Linear Tape-Open (LTO) is rated for up to 30 years in a climate-controlled environment and is currently in use by most industries, including broadcast and corporate digital data systems, with up to 45 TB (40.92 TiB) of compressed storage per cartridge on LTO's ninth generation.
Hard disk drives[27] are currently available up to 30 TB (HDD) capacity in 3.5-inch format and 5TB in 2.5-inch laptop format. However, unlike optical media, they are limited to 5–25 years of operation lifespan due to inevitable mechanical failure or magnetic instability.

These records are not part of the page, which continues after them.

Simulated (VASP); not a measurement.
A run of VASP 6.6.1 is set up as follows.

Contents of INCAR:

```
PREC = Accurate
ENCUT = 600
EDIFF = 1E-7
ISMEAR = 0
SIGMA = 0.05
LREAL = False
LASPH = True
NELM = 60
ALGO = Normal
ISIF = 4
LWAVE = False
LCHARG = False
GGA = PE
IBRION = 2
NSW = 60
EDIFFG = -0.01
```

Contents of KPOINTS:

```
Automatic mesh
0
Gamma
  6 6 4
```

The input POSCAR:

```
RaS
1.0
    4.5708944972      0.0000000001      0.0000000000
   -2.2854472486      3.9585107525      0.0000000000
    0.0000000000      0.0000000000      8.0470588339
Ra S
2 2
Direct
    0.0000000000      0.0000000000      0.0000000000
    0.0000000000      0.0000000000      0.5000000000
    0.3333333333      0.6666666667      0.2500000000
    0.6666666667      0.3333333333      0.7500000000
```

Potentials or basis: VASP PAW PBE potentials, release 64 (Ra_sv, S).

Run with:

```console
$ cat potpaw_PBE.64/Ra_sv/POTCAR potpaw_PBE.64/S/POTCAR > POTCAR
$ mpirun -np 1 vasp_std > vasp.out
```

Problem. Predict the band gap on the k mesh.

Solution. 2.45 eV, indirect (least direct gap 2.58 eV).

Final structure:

Solid-state drives are currently available in up to 100 TB.[28] SSDs, unlike mechanical drives, have a relatively limited number of read/write cycles, and experience data rot over relatively short periods without power. The JEDEC standard specifies a minimum data retention time of one year without power.[29]
Accelerated thermal tests are only representative from a materials science perspective, this data is mostly used for manufacturing development, These discs would never pass 50 °C in real-world situations as even basic burial archival depth of 1–2 meters would keep them in the >20 °C range.[citation needed]
Ideal storage condition, e.g., 15 °C and 10% RH
Controlled storage condition, e.g., 25 °C and 50% RH, using the Eyring model (see: Eyring equation)
Uncontrolled storage condition, e.g., 30 °C and 80% RH, using the Arrhenius model (see: Arrhenius equation)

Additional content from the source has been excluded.